As the old saying goes, "If you can't find your senator or congressman on Capitol Hill, check The Palm."
For 35 years, the popular restaurant on 19th Street NW has been playing host to Washington's leading power brokers. Now, for the first time since Richard M. Nixon ruled the roost, the downtown landmark is about to get a much-needed (although not everybody agrees) face-lift.
The barricades will go up and the awning will come down Aug. 1, and when the restaurant reopens on Sept. 16 it will have a "refreshed interior, featuring a glass-enclosed veranda, an expanded dining room, and a larger bar with 'power' booths."
So where's a politico to grab a power lunch in the interim?
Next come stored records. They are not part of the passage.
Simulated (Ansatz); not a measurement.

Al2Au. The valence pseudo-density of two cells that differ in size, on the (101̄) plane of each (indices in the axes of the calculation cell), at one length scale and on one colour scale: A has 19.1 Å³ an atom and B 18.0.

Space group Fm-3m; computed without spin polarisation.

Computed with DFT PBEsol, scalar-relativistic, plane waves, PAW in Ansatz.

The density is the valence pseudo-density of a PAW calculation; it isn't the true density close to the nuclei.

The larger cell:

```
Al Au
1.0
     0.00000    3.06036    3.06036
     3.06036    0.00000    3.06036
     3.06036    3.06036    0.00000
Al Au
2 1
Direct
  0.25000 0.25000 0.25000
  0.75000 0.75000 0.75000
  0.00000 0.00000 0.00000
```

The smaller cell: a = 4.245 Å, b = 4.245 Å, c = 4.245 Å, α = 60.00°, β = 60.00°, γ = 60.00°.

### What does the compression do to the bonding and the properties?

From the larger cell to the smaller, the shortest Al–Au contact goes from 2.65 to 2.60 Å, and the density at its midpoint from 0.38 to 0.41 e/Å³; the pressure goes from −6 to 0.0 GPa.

"That's a good question," Tommy Jacomo, who with his brother Ray helped build the Palm in 1972, told Inside the Beltway yesterday. "I hope they all do carry-out."
Senate Minority Leader Mitch McConnell of Kentucky recalled an intriguing anecdote yesterday about Lady Bird Johnson, the widow of former President Lyndon B. Johnson who died Wednesday in Texas at age 94.
"When Lady Bird Taylor met the man she would marry in the fall of 1934, her first reaction was to pull back," recalled Mr. McConnell, quoting Mrs. Johnson as saying, "Lyndon came on very strong. My instinct was to withdraw."
Which isn't the least bit surprising.
After all, as the senator pointed out, "He asked her to marry him on their first date."
Sen. Barbara A. Mikulski this week drew attention to yet another crisis to strike Iraq: global warming.
"It is almost 10:30 in the morning in Washington. It is 6:30 in the evening in Baghdad. Yesterday, in Washington it was 98 degrees, and everybody was complaining about the heat wave. They couldn't wait until they got into air-conditioning.
"Well, it was 115 degrees in Baghdad and, boy, would I like to get our troops in air-conditioning — in air-conditioning back home," says the Maryland Democrat, who says she checks the temperature "every single day in Baghdad."
Did you hear about the two North Dakota farmers who filed a lawsuit last month in U.S. District Court so that they can start hemp farming in their state without fear of federal prosecution under the Controlled Substances Act?
Last February, the pair of farmers — state Rep. David Monson and Wayne Hauge — were issued state licenses to grow industrial hemp from North Dakota Agriculture Commissioner Roger Johnson. But when the growers applied for a Drug Enforcement Administration (DEA) permit to import and grow the seeds, they were met with silence.
And that's what concerns them.
One of the lawsuit's central arguments is that industrial hemp is defined to be those varieties of cannabis that have no drug value and are cultivated exclusively for fiber (ethanol/biofuels, textiles, apparel, fabrics, bags, shoes, socks, netting, canvas, carpet, mulch, fiberboard, insulation, boiler fuel, paper, newsprint, cardboard, packaging), and seed (bread, cereals, granola, ice cream, milk, flour, salad oils, margarine, soaps, shampoos, hand creams, cosmetics, lip balms, paints, solvents, inks, diesel fuel).
But the DEA, the lawsuit points out, considers industrial hemp plants to be "marijuana," the possession or production of which is subject to criminal penalties, including property forfeiture. Thus, the reason for the lawsuit.
"We are asking that DEA do nothing," explains Tim Purdon, one of the attorneys representing the farmers. "North Dakota's rules no longer require a DEA permit, so we are basically asking the court to tell DEA to leave our farmers alone."
(Disclaimer: Four Red, White & Blueberry hemp seed bars, a product of Canada and its farmers, were consumed by this columnist while writing the above item, sent to us by votehemp.com).